Chicago and Harold Washington
Harold Washington was known as Chicago’s first African American mayor (1983-87) and as a reform mayor who presided over a drastic reduction in patronage jobs, the death of “the machine as we knew it” in the face of massive city council resistance – a period called “council wars.” Washington’s innovative, neighborhood-oriented economic policy is less well known. City planner Robert Mier and a set of local academics and activists had created the Rehab Network and the Community Workshop in Economic Development, and their ideas infused Washington’s campaign. Mier later became Commissioner of Economic Development, and many others became involved in administrative posts or in continued neighborhood activism pressuring the city administration.

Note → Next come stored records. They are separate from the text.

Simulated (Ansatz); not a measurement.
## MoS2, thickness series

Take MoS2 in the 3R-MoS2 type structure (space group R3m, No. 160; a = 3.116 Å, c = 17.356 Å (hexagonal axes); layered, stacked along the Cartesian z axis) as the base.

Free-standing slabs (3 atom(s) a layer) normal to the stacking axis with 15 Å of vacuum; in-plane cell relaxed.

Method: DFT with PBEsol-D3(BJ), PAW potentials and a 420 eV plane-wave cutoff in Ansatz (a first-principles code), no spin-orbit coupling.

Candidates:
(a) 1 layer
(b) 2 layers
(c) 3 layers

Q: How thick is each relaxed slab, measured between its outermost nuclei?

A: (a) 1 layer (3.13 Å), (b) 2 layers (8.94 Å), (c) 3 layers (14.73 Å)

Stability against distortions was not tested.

For retrospective work on the Washington mayoralty, see Gary Rivlin, Fire on the Prairie (1992). See Pierre Clavel and Wim Wewel, eds., Harold Washington and the Neighborhoods (1991) for chapters by city workers and community activists. Joel Rast, Remaking Chicago: The Political Origins of Urban Industrial Change (1999), recounts the development of a neighborhood oriented economic policy and its promulgation for a number of years in the successor mayoralty of Richard M. Daley. Robert Mier’s Social Justice and Local Development Policy (1993) recounts his work, with co-authors from among his colleagues. See also Norman Krumholz and Pierre Clavel, Reinventing Cities: Equity Planners Tell Their Stories (Philadelphia: Temple University Press, 1994) and Cornell doctoral theses: Xolela Mangcu, “Harold Washington and The Cultural Transformation of Local Government in Chicago, 1983-1987″ (1997) and Kenneth Reardon, “Local Economic Development in Chicago 1983-1987″ (1990). A recent addition would be Pierre Clavel, Activists in City Hall: The Progressive Response to the Reagan Era in Boston and Chicago (2010).
Series VIII: Chicago
Research by Kenneth Reardon, Xolela Mangcu, and Pierre Clavel, and contributions from many others, are reflected in the Cornell collection. At this time, there are 40 city documents and other items from the neighborhood movement, 32 news clippings covering mainly the years 1980-1988, and eight longer manuscripts and published articles. There is also a 25-minute video, “Harold Washington and the Neighborhoods,” produced by Wim Wiewel and Pierre Clavel in 1991.
Other archival sources include the “Harold Washington Neighborhood Papers” collection, at the Chicago Historical Society, and collections at the Harold Washington Library in Chicago.